Simran Hans 

A Quiet Passion review – profound, painful Emily Dickinson biopic

Terence Davies’s film follows the American poet’s descent from wisecracking repartee to isolated creative rigour
  
  

Cynthia Nixon and Jennifer Ehle in Terence Davies’s A Quiet Passion.
Cynthia Nixon and Jennifer Ehle in Terence Davies’s A Quiet Passion. Photograph: Hurricane Films

In one of A Quiet Passion’s early scenes, the poet Emily Dickinson quips that “an argument about gender is an argument about war”. Terence Davies’s biopic of the 19th-century American writer sets itself up as a film About Gender, declaring its explicit interest in the war waged on women who write about their own misery.

We open with young Emily (Emma Bell) departing her all-girls seminary; the remainder of the film takes place almost entirely within the confines of the Dickinsons’ home in Amherst, Massachusetts. No matter the setting, both teenage Emily and the writer she eventually becomes (Cynthia Nixon, on blistering form) reject the religious framework forced on them. Each is invested in the matters of her soul; just not in the matter of its saving.

The first half plays like a colourful screwball comedy and mostly sees Dickinson bantering with new friend Vryling Buffam (Catherine Bailey), a wisecracking teacher with a tongue almost as razor-edged as her own. Nixon and Bailey have fun with the back and forth, though some may find their self-consciously witty repartee overly mannered. However, the pace lags and the tone soon turns morbid; Emily’s physical health deteriorates, with several gruelling scenes of her fitting and thrashing.

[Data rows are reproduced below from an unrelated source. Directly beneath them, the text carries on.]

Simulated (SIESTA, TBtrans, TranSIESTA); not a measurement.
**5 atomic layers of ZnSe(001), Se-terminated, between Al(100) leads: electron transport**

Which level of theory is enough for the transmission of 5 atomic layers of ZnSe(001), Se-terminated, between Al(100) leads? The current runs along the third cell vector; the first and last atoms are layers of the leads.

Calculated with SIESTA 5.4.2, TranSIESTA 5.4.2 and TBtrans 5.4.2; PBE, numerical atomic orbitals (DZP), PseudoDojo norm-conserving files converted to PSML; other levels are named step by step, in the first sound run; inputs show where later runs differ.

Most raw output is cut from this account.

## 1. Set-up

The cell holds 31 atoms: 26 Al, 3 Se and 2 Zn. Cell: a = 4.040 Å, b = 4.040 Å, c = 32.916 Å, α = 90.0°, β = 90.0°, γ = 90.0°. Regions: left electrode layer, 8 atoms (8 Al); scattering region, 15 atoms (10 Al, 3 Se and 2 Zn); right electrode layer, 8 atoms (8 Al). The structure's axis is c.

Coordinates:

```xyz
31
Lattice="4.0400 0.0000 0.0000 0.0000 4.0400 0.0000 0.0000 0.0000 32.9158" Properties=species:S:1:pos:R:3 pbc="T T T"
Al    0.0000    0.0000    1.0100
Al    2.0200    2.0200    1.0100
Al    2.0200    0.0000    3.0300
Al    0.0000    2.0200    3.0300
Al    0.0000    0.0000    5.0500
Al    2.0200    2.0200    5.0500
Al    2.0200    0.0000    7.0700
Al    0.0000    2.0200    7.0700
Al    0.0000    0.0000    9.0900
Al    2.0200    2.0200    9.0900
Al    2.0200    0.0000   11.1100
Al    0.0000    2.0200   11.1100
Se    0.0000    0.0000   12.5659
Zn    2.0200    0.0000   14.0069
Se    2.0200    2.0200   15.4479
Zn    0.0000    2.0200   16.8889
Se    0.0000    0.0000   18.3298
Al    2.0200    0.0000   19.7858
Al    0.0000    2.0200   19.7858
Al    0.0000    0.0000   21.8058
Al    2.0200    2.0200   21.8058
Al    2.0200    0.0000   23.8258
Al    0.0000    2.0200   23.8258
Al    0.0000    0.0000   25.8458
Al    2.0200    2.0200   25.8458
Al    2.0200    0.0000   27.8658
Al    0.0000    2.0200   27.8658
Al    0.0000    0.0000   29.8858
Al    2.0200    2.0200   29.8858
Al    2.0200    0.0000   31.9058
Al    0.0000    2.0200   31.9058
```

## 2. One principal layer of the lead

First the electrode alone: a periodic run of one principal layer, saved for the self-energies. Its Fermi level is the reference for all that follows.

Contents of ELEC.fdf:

A Quiet Passion trailer: Cynthia Nixon in Terence Davies’ biopic of poet Emily Dickinson

As time passes, Emily’s sparky contrariness calcifies into bitterness, the sharpness of her prose also lacerating her romantic prospects; the “meticulous guarding of her soul’s independence” creating a chasm between her success and her self-esteem. “In matters of the soul, you are rigorous,” says Vinnie (Jennifer Ehle) to her sister. Emily’s response? That “rigour is no substitute for happiness”. But deep down, Nixon’s Emily knows that marriage would constrict her creativity. This tension is the film’s main preoccupation and its most precise profundity: the blunt, exhausting pain of living alone and in one’s own head.